Mexico ’86 – one of the greatest ever World Cup finals – was graced, nay dominated, by one team and more specifically one man – Diego Maradona.


Argentina, the 1978 winners on home soil, had a solid, if unspectacular squad. Head Coach Carlos Bilardo guided the side comfortably through the group stages where Maradona had already showed glimpses of why he had been the subject of two world record transfer deals.


The little man from the streets of Villa Fiorito on the south side of Buenos Aires was not alone in making an impact. In attack he was ably assisted by Jorge Valdano and Jorge Burruchaga who each bagged vital goals en route to winning football’s greatest prize.

From the first knockout round onwards, Maradona and Co. really came alive. La Albiceleste disposed of neighbours Uruguay before famously knocking England out in the quarter-finals in a grudge match spiced-up by the animosity created by the Falklands War four years earlier. ‘God’ was certainly an Argentinian that day as his assist for Maradona’s hotly contested first goal was then superseded by his other-worldly second put them on course to win their second world crown.

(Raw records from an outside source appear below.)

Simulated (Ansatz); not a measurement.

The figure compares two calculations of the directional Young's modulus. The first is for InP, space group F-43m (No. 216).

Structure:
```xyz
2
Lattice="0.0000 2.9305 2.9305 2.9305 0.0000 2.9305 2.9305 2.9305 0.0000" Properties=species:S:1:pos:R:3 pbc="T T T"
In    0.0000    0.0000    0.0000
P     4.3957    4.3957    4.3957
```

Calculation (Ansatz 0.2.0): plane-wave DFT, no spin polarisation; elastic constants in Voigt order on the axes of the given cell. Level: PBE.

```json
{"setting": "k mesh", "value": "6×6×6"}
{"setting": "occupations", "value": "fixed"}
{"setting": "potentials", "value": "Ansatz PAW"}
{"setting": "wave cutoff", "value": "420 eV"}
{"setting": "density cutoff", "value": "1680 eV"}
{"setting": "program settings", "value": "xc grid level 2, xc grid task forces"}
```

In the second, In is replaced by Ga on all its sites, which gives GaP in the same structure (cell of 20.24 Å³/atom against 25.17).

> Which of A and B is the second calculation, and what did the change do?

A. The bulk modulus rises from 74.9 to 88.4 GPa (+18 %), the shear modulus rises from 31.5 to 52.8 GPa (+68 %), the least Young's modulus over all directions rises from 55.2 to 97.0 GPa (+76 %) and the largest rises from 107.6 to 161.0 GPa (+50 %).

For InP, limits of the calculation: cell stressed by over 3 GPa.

Another Maradona masterclass inspired Argentina to a semi-final win over Belgium before they took on the stoic West Germans in the final at the Azteca Stadium in Mexico City in front of 115,000 people.

Having raced into a two-goal lead, tired legs allowed the Germans to draw level and look the more likely winners as normal time began to run out. But with just six minutes remaining, Maradona cut open the German back line with a precise pass to set up Burruchaga. His neat finish past Harald Schumacher secured glory for the team in the famous blue and white stripes and confirmed Diego Maradona as the greatest player on Earth.